At Abû Shahrain indeed we should expect to find traces of one of the earliest and most sacred shrines of the Sumerians, for here dwelt Enki, the mysterious god of the deep. The remains of his later temple now dominates the group, the great temple-tower still rising in two stages (A and B) at the northern end of the mound. Unlike the other cities of Sumer, Eridu was not built on the alluvium. Its situation is in a valley on the edge of the Arabian desert, cut off from Ur and the Euphrates by a low pebbly and sandstone ridge. In fact, its ruins appear to rise abruptly from the bed of an inland sea, which no doubt at one time was connected directly with the Persian Gulf; hence the description of Eridu in cuneiform literature as standing "on the shore of the sea." Another characteristic which distinguishes Eridu from other cities in Babylonia is the extensive use of stone as a building material. The raised platform, on which the city and its temple stood, was faced with a massive retaining wall of sandstone, no doubt obtained from quarries in the neighbourhood, while the stairway (marked D on the plan) leading to the first stage of the temple-tower had been formed of polished marble slabs which were now scattered on the surface of the mound. The marble stairs and the numerous fragments of gold-leaf and gold-headed and copper nails, which Taylor found at the base of the second stage of the temple-tower, attest its magnificence during the latest stage of its history. The name and period of the city now covered by the neighbouring mound of Tell Lahm, which was also examined by Taylor, have not yet been ascertained.

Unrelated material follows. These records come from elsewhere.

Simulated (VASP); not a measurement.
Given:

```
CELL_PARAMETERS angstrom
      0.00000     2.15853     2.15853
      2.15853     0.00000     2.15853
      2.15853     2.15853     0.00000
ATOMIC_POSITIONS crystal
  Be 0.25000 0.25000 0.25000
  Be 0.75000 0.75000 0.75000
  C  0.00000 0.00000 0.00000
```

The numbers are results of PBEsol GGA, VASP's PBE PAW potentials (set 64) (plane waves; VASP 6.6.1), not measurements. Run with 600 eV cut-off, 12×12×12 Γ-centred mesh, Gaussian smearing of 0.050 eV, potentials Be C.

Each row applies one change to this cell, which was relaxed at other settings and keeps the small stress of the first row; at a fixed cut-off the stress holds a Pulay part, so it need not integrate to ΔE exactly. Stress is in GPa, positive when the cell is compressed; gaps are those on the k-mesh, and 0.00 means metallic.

It will thus be seen that excavations conducted on the sites of the more famous cities of Sumer have not, with the single exception of Nippur, yielded much information concerning the earlier periods of history, while the position of one of them, the city of Isin, is still unknown. Our knowledge of similar sites in Akkad is still more scanty. Up to the present time systematic excavations have been carried out at only two sites in the north, Babylon and Sippar, and these have thrown little light upon the more remote periods of their occupation. The existing ruins of Babylon date from the period of Nebuchadnezzar II., and so thorough was Sennacherib's destruction of the city in 689 B.C., that, after several years of work, Dr. Koldewey concluded that all traces of earlier buildings had been destroyed on that occasion. More recently some remains of earlier strata have been recognized, and contract-tablets have been found which date from the period of the First Dynasty. Moreover, a number of earlier pot-burials have been unearthed, but a careful examination of the greater part of the ruins has added little to our knowledge of this most famous city before the Neo-Babylonian era. The same negative results were obtained, so far as early remains are concerned, from the less exhaustive work on the site of Borsippa. Abû Habba is a far more promising site, and has been the scene of excavations begun by Mr. Rassam in 1881 and 1882, and renewed by Père Scheil for some months in 1894, while excavations were undertaken in the neighbouring mounds of Deir by Dr. Wallis Budge in 1891. These two sites have yielded thousands of tablets of the period of the earliest kings of Babylon, and the site of the famous temple of the Sun-god at Sippar, which Narâm-Sin rebuilt, has been identified, but little is yet accurately known concerning the early city and its suburbs. The great extent of the mounds, and the fact that for nearly thirty years they have been the happy hunting-ground of Arab diggers, would add to the difficulty of any final and exhaustive examination. It is probably in the neighbourhood of Sippar that the site of the city of Agade, or Akkad, will eventually be identified.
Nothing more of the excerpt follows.